An Ode to the Young - What Businesses Risk Losing if They Fail to Listen to Today's Youth

Yet, in the hallways of executive offices and in business circles, there is much maligning of the youth. The common complaint is that "they just don't want to work."  

Let’s look at it from the youth’s perspective. The youth did not start any of the wars currently being fought. The youth does not (yet) control the levers of political power and therefore did not create policies that left land and seas polluted. The youth also did not raise the relative cost of an education, crash the stock market repeatedly, or create business environments in which working fulltime no longer pays a livable wage. If this is the prism through which you are viewing the world, then no wonder some of the youth no longer see the point in working that hard. What do they have to look forward to except huge educational debt, unaffordable housing, low wages, and a polluted world?

Study after study shows that the majority of millennials and younger Americans care deeply about the environment and climate change. The first youth-led trial in U.S. history tackling the effect of climate change on younger generations will take place next year.

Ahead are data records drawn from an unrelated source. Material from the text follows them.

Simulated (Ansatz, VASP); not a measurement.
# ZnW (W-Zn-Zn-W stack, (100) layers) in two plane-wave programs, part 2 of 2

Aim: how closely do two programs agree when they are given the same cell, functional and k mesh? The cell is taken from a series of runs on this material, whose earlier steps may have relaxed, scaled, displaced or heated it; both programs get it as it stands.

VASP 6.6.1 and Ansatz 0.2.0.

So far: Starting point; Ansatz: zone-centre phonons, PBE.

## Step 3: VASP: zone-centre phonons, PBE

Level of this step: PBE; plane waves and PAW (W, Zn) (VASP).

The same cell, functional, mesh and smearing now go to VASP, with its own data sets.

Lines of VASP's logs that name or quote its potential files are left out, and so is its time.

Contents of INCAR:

Anyone who runs a business and is complaining about the youth should perhaps instead listen to what they are telling us: they will soon become the largest segment of our candidate pool and our consumer base.  And if they feel that they are not being heard, they will not want to work for us or buy what we are selling.

Between 1980 and 2020, the average price of tuition, fees, and room and board for an undergraduate degree increased 169%, according to a recent report from the Georgetown University Center on Education and the Workforce.